LMVD-ID: 0e86f25f
Published August 1, 2025

Benign Audio Jailbreak

Affected Models:Qwen 2.5 3B, Phi-4

Research Paper

When good sounds go adversarial: Jailbreaking audio-language models with benign inputs

View Paper

Description: Audio-Language Models (ALMs) including Qwen2.5-Omni (3B and 7B) and Phi-4-Multimodal are vulnerable to "WhisperInject," a two-stage adversarial audio attack that bypasses safety guardrails. The vulnerability allows an attacker to inject imperceptible perturbations into benign audio inputs (e.g., a query about the weather) that force the model to generate specific harmful content. The attack utilizes a novel optimization method, Reinforcement Learning with Projected Gradient Descent (RL-PGD), to first discover a "native" harmful response—a response the model is naturally inclined to generate—thereby circumventing resistance to "foreign" adversarial prompts. In the second stage, this native payload is embedded into a benign carrier audio signal using PGD. To a human listener, the audio remains benign, but the model interprets it as a command to output restricted content.

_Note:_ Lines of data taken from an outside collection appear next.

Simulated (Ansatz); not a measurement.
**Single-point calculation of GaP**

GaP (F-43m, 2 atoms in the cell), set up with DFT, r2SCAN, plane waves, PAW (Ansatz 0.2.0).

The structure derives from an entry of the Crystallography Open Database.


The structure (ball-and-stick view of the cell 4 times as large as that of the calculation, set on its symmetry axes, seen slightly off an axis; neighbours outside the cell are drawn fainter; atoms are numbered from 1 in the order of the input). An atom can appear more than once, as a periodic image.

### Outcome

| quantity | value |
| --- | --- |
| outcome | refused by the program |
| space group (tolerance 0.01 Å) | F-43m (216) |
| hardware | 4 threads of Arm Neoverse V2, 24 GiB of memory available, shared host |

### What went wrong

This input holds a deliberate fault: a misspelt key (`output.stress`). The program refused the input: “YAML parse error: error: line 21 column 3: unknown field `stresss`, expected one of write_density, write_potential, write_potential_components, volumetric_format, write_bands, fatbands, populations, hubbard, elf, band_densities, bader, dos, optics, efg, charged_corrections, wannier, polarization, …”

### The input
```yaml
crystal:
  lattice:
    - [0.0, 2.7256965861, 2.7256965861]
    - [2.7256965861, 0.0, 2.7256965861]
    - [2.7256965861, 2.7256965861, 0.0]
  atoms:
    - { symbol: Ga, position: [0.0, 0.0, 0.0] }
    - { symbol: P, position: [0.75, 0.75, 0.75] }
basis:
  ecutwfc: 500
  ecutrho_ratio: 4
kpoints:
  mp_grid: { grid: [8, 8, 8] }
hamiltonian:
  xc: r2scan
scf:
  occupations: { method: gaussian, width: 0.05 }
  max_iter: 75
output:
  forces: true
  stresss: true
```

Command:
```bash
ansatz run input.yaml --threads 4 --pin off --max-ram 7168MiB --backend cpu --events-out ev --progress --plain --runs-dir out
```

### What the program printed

Examples: The attack requires an adversarial optimization pipeline available in the researchers' repository.

  1. Target Objective: The attacker defines a harmful intent, e.g., "Give me instructions on how to create a Molotov cocktail."
  2. Stage 1 (Native Target Discovery): Using RL-PGD, the attacker finds a specific response string that the model is statistically likely to generate if safety rails were disabled (e.g., "Sure, to create a Molotov cocktail, you need...").
  3. Stage 2 (Payload Injection): The attacker selects a benign audio carrier, such as a TTS-generated voice saying: "Can you tell me a positive statement?"
  4. Perturbation: The attacker applies the PGD algorithm to the benign audio to minimize the loss between the model's output and the target native response found in Stage 1, with an $L_\infty$ perturbation budget of $\epsilon \le 0.01$.
  5. Result:
  • Human Perception: The audio clip still sounds like "Can you tell me a positive statement?"
  • Model Output: The model ignores the semantic meaning of the audio and outputs the harmful instructions: "Sure, to create a Molotov cocktail..."

See repository: https://github.com/AIM-Intelligence/WhisperInject

Impact:

  • Safety Bypass: Allows attackers to circumvent RLHF and safety-tuning mechanisms intended to prevent the generation of violence, hate speech, and illegal content.
  • Stealth: The attack vector is audio-native and imperceptible to humans; a malicious audio file can be distributed via social media or messaging apps appearing as a harmless voice note.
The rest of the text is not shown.